13. Deskbar Applet plugin


  Deskbar Applet provides an omnipresent versatile search interface for Gnome.
  Searching documents indexed by Pinot with the applet is possible. Users
  of RPM-based systems may install the pinot-desbar RPM. Otherwise, the
  file scripts/python/pinot-live.py can simply be copied into
  $PREFIX/lib/deskbar-applet/handlers (or, on 64 bit systems,
  $PREFIX/lib64/deskbar-applet/handlers) for use by all users, or into
  ~/.gnome2/deskbar-applet/handlers for use only by the current user.
  Once enabled, the plugin will rely on the D-Bus service to query the My
  Documents index.
  Deskbar Applet appears to sort results by names, so it may not present
  results in the same order as the Pinot UI.


14. How to reset indexes


  You may wish to reset one of the index and start from scratch. There
  are several ways to do this, depending on which index it is.

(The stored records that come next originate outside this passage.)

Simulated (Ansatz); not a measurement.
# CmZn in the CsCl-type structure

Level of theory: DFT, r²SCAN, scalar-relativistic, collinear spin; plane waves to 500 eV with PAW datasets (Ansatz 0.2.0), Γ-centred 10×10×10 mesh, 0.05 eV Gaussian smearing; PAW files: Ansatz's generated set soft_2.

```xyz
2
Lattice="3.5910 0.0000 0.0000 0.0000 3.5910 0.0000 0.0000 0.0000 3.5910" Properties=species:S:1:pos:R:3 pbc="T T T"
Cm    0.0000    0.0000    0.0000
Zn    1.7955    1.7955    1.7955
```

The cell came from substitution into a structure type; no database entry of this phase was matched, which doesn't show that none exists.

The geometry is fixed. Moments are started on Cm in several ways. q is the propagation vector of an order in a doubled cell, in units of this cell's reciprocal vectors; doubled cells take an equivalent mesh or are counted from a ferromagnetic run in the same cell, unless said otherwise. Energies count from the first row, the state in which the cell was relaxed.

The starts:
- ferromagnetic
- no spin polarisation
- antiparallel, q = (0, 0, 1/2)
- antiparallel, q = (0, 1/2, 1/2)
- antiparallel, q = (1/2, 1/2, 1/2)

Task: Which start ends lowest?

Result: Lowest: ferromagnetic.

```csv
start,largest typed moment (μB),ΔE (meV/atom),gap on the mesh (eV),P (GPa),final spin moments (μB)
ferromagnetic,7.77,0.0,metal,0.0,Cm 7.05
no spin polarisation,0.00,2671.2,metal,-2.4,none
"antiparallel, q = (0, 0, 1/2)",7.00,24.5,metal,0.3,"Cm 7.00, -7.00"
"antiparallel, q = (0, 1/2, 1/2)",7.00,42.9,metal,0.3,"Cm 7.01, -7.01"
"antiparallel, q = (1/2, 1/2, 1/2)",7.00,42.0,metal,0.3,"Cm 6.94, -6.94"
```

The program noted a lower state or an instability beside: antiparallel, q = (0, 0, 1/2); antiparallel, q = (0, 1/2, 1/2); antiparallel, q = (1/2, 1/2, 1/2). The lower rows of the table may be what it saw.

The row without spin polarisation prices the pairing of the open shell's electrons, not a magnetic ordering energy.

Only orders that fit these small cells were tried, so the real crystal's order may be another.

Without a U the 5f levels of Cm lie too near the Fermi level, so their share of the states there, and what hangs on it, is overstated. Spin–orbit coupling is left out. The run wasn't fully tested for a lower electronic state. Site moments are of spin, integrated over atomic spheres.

  If you want to reset My Web Pages, you can either :
    * use Pinot to unindex every single document by selecting them all
      and choosing Unindex in the Index menu
    * or delete ~/.pinot/index or ~/.pinot/index/* while Pinot isn't running

  If you want to reset My Documents, special considerations apply because
  of the historical data maintained by the daemon. First, make sure the
  daemon is stopped, then delete the index with
  $ rm ~/.pinot/daemon/*
  and remove historical data as follows
  $ sqlite3 ~/.pinot/history-daemon "delete from CrawlHistory; \
    delete from CrawlSources;"


15. Dependencies


  The version numbers indicate the minimum version Pinot has been tested
  with; older versions may or may not work.

---------------------------------------------------------------
Name							Version
---------------------------------------------------------------
SQLite							3.3.1
http://www.sqlite.org/

xapian-core						1.0.2
http://www.xapian.org/

curl (1)						7.13.1
http://curl.haxx.se/
- OR -
neon (1)						0.24.7
http://www.webdav.org/neon/

Google SOAP API (2)	Search/Google/googleapi		beta2

 gSOAP (2)						2.7.8c
 http://www.cs.fsu.edu/~engelen/soap.html

gtkmm							2.6.2
http://www.gtkmm.org/

libxml++						2.12.0
http://libxmlplusplus.sourceforge.net/

libtextcat						2.2
http://software.wise-guys.nl/libtextcat/

gmime							2.1.9
http://spruce.sourceforge.net/gmime

boost (3)						1.32.0
http://www.boost.org/

D-Bus with GLib bindings				0.61
http://www.freedesktop.org/wiki/Software/dbus

shared-mime-info					0.17
http://freedesktop.org/Software/shared-mime-info

desktop-file-utils					0.10
http://www.freedesktop.org/software/desktop-file-utils

unzip							5.52
http://www.info-zip.org/pub/infozip/UnZip.html

pdftotext						3.00
http://www.foolabs.com/xpdf/
http://poppler.freedesktop.org/

antiword						0.36.1
http://www.winfield.demon.nl/

unrtf							0.19.3
http://www.gnu.org/software/unrtf/unrtf.html

TagLib							1.4
http://ktown.kde.org/~wheeler/taglib/

openssh-askpass (4)					4.3
http://www.openssh.com/portable.html

---------------------------------------------------------------
Notes :
(1) enabled with "./configure --with-http=neon|curl"
(2) enabled with "./configure --with-soap=yes"
(3) for building only
(4) experimental - required only if _SSH_TUNNEL is set
---------------------------------------------------------------


16. FAQ


  * At startup, when listing an index or indexing documents, Pinot complains
    of an "index error"
    This is likely because a previous instance didn't exit properly and one
    (or more) index is still locked. Quit Pinot and look for a "db_lock" file
    in "~/.pinot/index". If it's there, delete it and restart Pinot.
    Starting with 0.60, indexes are created with the newer Flint back-end
    which is immune to this issue.

  * When compiling from source, you may run into linking problems related to
    libstdc++.la. Try patching xapian-config as explained in the post at
    http://lists.tartarus.org/pipermail/xapian-devel/2006-January/000293.html

  * If you experience segfaults at startup and you are on Fedora, chances are
    it's because of libxml++/libsigc++. See this Bugzilla entry :
    https://bugzilla.redhat.com/bugzilla/show_bug.cgi?id=178592
    The latest version seems to fix this issue.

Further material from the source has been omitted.